In her 65-page ruling denying Apple's request for a preliminary injunction against Samsung, Koh attempted to redact nearly two dozen sentences or short fragments. But because of a formatting characteristic in the prior electronic version, the redacted material can be viewed by copying text from the PDF and pasting it into another document.
Late last week, a U.S. judge Lucy Koh declined to award a preliminary injunction over Galaxy line of smartphones and tablets in the United States. The Judge admitted that Samsung infringed some of Apple's patents, but she declined to issue a ban, because of a lack of evidences.
In her ruling, Koh wrote that for some of the smartphones, "Apple has established a likelihood of success on the merits at trial."
Koh added that Apple would likely prove Samsung infringed one of its tablet patents. However, Apple had not shown that it was likely to overcome Samsung's challenges to the patent's validity, Koh wrote.
Apple must demonstrate both infringement and validity to succeed in its lawsuit.

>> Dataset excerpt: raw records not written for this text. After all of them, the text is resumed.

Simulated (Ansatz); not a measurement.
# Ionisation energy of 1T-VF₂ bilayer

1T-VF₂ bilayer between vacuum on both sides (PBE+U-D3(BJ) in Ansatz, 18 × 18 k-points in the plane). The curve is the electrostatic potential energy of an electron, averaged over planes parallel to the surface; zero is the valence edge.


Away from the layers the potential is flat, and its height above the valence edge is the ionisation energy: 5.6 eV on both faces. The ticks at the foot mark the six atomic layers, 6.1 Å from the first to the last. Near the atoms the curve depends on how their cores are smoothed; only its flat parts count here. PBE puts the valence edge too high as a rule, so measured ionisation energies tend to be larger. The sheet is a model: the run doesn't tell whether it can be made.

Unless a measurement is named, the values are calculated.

Interestingly, Apple has licensed to third parties one key iOS patent covering the "scrollback" feature displaying the linen texture when elastically scrolling beyond the end of a document or webpage. Licenses for the patent were obtained by Nokia and IBM, and Apple offered a license to Samsung.
Apple asserted this patent against Samsung as part of its failed attempt to get an injunction against Galaxy devices, and the court order denying the injunction includes general discussion of how past licensing behavior affects the decision of whether or not to grant an injunction. The discussion is nestled among two redacted statements shown to The Verge that confirm the '381 patent was licensed to IBM and Nokia, and that Apple offered a license to Samsung in November of 2010 as part of settlement negotiations.